If there are such things as timid people in a down-to-earth place like the Lancashire mill town of Bolton I’ve got news for them. There is absolutely no need to knock at the knees when you walk past the strange house at 311, Hulton Lane. It isn’t half as haunted as it’s supposed to be. In fact, if you were to spend the night there you would be more likely to kill yourself with laughter than die of fright. I know, for I have spent six nights in the place which is supposed to be haunted by a couple of benign spirits and a malicious ghost who throws his weight about every Saturday night.

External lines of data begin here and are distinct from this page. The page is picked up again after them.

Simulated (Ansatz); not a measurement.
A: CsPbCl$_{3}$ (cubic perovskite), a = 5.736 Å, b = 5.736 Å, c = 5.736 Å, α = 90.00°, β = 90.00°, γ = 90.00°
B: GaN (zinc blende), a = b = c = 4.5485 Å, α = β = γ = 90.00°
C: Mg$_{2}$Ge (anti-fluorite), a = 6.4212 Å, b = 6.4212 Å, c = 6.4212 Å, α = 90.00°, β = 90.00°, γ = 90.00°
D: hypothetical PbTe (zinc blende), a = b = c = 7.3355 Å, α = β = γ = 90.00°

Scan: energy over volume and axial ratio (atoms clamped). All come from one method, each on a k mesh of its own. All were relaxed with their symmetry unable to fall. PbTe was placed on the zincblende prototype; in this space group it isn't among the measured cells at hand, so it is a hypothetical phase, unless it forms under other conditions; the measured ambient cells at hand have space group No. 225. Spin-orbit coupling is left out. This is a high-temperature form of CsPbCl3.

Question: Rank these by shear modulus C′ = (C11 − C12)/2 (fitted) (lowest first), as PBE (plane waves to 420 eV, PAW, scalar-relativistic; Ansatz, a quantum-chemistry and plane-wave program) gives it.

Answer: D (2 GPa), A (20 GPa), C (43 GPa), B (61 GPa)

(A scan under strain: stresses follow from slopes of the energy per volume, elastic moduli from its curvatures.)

I must confess that I did not go without a certain amount of apprehension. It was just about the most haunted house in Britain, I was informed. And Mr David Cohen, a member of Manchester Psychical Research Society, told me bloodcurdling tales of chairs and pokers being hurled about mysteriously. Mr Leo Beckett, his wife, Elsie, and their 15-year-old son, Robert, did nothing to dispel my fears. They told me that Croaky – they call the malicious ghost that because he has a hoarse voice – has made their life sheer hell. He had, according to them: Wrecked the electricity meter and wiring; Blown up the gas meter; and Set fire to skirting boards, walls and floorboards. 

I found plenty of evidence of a wrecker at work. Mrs Beckett was cooking on a coal fire (as she has done for a year) and the place was lit by oil lamps only. “It’s all Croaky’s fault,” Mrs Beckett told me. Local electricity board and gas board officials certainly agreed with her. At the electricity board office I was told: “The family maintain it was the work of spirits. All we know is that the damage was done. We cut off the supply for safety.” At the gas board offices I was told that they too had cut off the supply because of the danger. They also told me that holes had been drilled in the pipe which fed gas through the meter.

Bolton fire brigade confirmed that they had been called twice to fires at the house, but had seen no ghost. Nor had the common-sense constables of Bolton police who were called in to investigate. And I’m not surprised. Because however lustily he may rant and roar with the Becketts, Croaky is shy with strangers. He didn’t put in a single appearance on the six Saturday nights I spent with the Becketts. I did, however, have a conversation with a voice I was told belonged to one of Croaky’s chums – kind spirit the Becketts call “Pal.”

Mrs Beckett and her son were upstairs. Mr Cohen, Mr Beckett and I were downstairs. Suddenly a voice floated down the stairs and a voice in a broad Lancashire accent asked if Mr Beckett had got his cigarettes. Apparently the spirit had conjured up 700 of Mr Beckett’s favourite brand. When I suggested to Mr Cohen that we should go upstairs to introduce me to “Pal,” he was horrified. “You would upset the mind forces, ” he exclaimed. When I pointed out that Mrs Beckett and her son were already upstairs, he replied: “Ah, but they are not sceptics.” 

He explained that “Pal” and a fellow good spirit called “Richard” were so happy at the Becketts that they frequently sang songs and talked all night. This, I concluded, must be rather hard on the neighbours – and I was right. Mrs Frederick Jackson, who lives with her family on the other side of the Becketts, said: “Nothing unearthly happened in the house before the Becketts moved in three years ago. We know because we have lived here 20 years.”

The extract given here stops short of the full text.